Editor’s Note: This scouting report is based off of Mark Appel‘s 2011 Cape Cod League debut appearance.
Stanford’s Mark Appel is one of the top pitching prospects in the 2012 MLB Draft. He profiles as a ground ball pitcher and should see an increase in swing and miss pitches once he fills out his frame and can snap the slider at a higher speed. He showcases three MLB average pitches, with two above average offerings at this stage. Additional weight and improved secondary offerings could make him the first selection in next year’s draft.
Height: 6′ 6″
Weight: 200 lbs.
Tall, limber, projectable right hander that is currently light in the pants. Roughly 200 lbs. on his 6’6″ frame. Can easily put on 25-30 pounds as he matures and I see a nice power pitcher that can sit at the top of a rotation.
Mark Appel‘s fastball sits easily in the 94-95 mph range and he dialed it up to 97 mph on his debut night. As with most of his arsenal, he commands this pitch rather well, keeping the ball down in the zone constantly.
The fastball was fouled off even in hitters counts when they knew it was coming. Guys had trouble getting square contact and even when hit hard, they were ground balls that would have been eaten up in the professional ranks.
I have seen him dial it up to 98 mph in other encounters and others have seen him hit 99 mph. With additional lower half strength and weight gain, he may sit in the 96 mph range with the four-seam fastball.
This pitch has real good tempo and action off of the fastball, making him effective in keeping hitters off-balance. The fade is even heightened from the arm slot and most likely will be his bread and butter offering outside the fastball as a professional.
Mark Appel‘s slider sat 81-82 mph, but was surprisingly tight. He works it out of the zone and away from contact, likely because of the offering’s speed. I have never seen him throw this inside on the right handed hitters and he hardly threw it against the left handed batters.
I think this pitch has solid room for improvement. Seeing the tight action, maturation could make this pitch sit better off the four-seam and enhance his arsenal.
This pitch was not utilized in his Cape Cod debut and it is a slight cross between two seam fastball and cutter. It sits in the 88-90 mph range mostly, but I have seen it ride up to 93 mph.
It’s a heavy ball with nice late lateral movement and he has plus command of the pitch. The ball sits well in the zone and is very tough for hitters to square up on.
This pitch could use some improvement with better rotation, but it is improving and an encouraging sign. Seeing the impressive circle change, it is wise to establish this pitch more often over a diet heavy in four-seam fastballs.

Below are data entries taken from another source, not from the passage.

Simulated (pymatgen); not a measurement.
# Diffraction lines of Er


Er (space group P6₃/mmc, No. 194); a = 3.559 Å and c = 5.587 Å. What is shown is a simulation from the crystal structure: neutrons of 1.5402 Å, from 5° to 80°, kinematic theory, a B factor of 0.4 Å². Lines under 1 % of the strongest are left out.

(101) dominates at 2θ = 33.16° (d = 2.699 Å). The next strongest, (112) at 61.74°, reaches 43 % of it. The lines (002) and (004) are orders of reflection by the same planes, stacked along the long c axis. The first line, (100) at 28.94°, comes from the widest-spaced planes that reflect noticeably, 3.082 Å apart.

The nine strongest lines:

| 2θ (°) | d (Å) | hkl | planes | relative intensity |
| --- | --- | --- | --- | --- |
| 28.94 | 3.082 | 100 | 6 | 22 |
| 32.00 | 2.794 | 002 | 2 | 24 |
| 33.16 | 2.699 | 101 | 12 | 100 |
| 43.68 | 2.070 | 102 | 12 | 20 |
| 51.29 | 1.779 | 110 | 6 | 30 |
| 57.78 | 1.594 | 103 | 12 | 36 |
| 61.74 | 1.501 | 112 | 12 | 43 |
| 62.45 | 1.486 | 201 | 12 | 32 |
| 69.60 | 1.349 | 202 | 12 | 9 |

Mark Appel is a downhill thrower with nice easy action coming out from a lower 3/4 slot. He places no additional pressure on the elbow or shoulder at this stage, as everything falls in a correct path.
The lower half push could improve with the help of lower leg development in order to help sustain the foundation to late longer, arm speed in relation to the delivery. He has excellent stride length that enhances his pitches by cutting 6-7 feet before releasing the pitch.
He has a solid, full extension to go along with an effective follow through; these together help keep the ball down in the zone. His size allows for a very high release point that generates a nice downward plane action on all his pitches.
Mark Appel‘s command is the reason I rate him so high on the board. For such a large man on the mound, he remains on top of the ball well.
He constantly attacks down in the zone and to both sides of the plate with the fastball and change up, hitting the black at will. He maintains a clear understanding of his current ablity and locates pitches in and out of the zone. He can always improve his control of the slider, but he tends to cut off the plate mainly due to the speed of the offering.